Three essays on risk management in electricity markets
Electricity markets are significantly more volatile than other comparable commodity markets because of the non-storable nature of electricity. Thus, market participants are exposed to significant risks caused by extreme price outcomes, periods of heightened volatility, and their transmission between interconnected markets. In addition, uncertainties induced by the current transition from fossil fuel to renewable energy sources for power generation pose substantial challenges. For retailers or generators, these challenges include making decisions on effective investments and hedging, and for regulators, guaranteeing a reliable, secure supply of electricity. This thesis aims to shed light on risk management in the Australian National Electricity Market (NEM) in the above context. It follows the format of ‘thesis by publication’ and contains three research papers, each of which explores one or more related dimensions.
The first study examines volatility spillover effects across interconnected regions in the NEM. This study applies the econometric framework originally proposed by Diebold and Yilmaz (2009, 2012) to assess market aggregate spillover effects and their directional decomposition between individual regions, both statically and dynamically. We find that spillover effects are significantly influenced by regional proximity and interconnectors, while exhibiting different patterns during peak and off-peak hours. We further relate the dynamic spillover patterns to specific short-term market events as well as to long-term changes in the renewable energy share and the generation capacity, and to the implementation of a carbon pricing mechanism.

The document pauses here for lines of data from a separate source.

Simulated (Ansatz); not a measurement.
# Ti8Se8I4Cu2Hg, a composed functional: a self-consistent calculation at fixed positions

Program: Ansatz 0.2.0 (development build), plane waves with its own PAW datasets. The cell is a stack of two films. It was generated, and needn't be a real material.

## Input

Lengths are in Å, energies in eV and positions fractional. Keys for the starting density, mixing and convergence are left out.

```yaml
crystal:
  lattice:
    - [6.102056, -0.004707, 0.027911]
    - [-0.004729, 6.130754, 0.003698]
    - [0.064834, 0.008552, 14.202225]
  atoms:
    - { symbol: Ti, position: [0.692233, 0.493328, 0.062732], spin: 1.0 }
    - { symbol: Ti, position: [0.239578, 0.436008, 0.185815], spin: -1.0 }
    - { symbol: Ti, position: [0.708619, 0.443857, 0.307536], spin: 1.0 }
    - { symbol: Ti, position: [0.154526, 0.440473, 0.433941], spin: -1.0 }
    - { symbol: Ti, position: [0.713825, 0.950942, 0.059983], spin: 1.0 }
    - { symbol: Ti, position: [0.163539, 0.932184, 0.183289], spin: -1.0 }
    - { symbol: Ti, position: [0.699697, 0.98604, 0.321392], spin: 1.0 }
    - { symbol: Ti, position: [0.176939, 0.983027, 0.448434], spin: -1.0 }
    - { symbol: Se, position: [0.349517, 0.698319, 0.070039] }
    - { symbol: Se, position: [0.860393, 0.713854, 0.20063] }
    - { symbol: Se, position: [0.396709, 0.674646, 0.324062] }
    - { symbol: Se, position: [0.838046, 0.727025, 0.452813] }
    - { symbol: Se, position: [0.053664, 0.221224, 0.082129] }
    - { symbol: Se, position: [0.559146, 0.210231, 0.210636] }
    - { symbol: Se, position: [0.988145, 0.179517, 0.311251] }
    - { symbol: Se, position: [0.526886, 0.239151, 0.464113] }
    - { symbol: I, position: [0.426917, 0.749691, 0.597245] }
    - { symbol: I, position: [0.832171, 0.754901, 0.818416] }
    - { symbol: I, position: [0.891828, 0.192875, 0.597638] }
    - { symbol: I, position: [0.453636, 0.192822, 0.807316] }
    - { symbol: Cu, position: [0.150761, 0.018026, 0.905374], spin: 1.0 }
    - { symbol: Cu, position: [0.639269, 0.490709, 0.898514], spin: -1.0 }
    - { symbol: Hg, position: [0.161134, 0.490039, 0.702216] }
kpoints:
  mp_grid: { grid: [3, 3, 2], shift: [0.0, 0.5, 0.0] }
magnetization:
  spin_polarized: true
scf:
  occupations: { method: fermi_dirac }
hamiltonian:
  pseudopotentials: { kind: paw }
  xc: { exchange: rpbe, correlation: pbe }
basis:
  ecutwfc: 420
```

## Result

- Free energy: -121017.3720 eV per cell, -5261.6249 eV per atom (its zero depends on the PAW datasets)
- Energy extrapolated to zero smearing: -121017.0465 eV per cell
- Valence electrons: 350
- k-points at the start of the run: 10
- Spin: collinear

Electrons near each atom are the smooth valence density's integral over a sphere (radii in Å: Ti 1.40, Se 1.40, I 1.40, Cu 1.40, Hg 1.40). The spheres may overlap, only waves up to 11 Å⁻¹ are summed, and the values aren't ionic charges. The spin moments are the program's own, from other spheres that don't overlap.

The second study extends the analysis of the first and focuses on extreme price outcomes. It examines the persistence of price spikes for individual markets and the dependence of extreme prices across different regions in the NEM. We apply the extremogram (Davis and Mikosch, 2009; Davis et al., 2011, 2012) to both 5-minute and half-hourly prices and find that extreme prices are more persistent in markets with a higher share of intermittent renewable energy, or more concentrated markets than in the other markets. We also find significant extremal dependence between physically interconnected adjacent regions, which shows asymmetric patterns. Further, based on the estimated extremograms, we show the effectiveness of the Australian Energy Market Commission’s 2016 rebidding rule change in reducing the strategic behaviour of market participants.
The third study examines the profitability and investment risk of different generation technologies used in the NEM, by assessing dispatch-weighted prices (DWPs) and earnings-at-risk (EaR) of generators. We find that dispatchable generators, such as hydro, natural gas, battery storage, kerosene and diesel oil plants with controllable and flexible output, achieve significantly higher DWPs than less flexible generators, such as coal fired power plants. They also achieve higher DWPs than non-dispatchable renewable energy generation from solar and wind farms. In addition, although dispatchable and flexible generators that have stronger correlations with spot prices have significantly higher upside earnings potential compared to coal fired power plants and variable renewable energy generators, their EaRs are also much higher, which indicates greater uncertainty in profits. Further, DWPs and earnings are affected by seasonal patterns, and higher uncertainty and dispersion in summer are observed for both.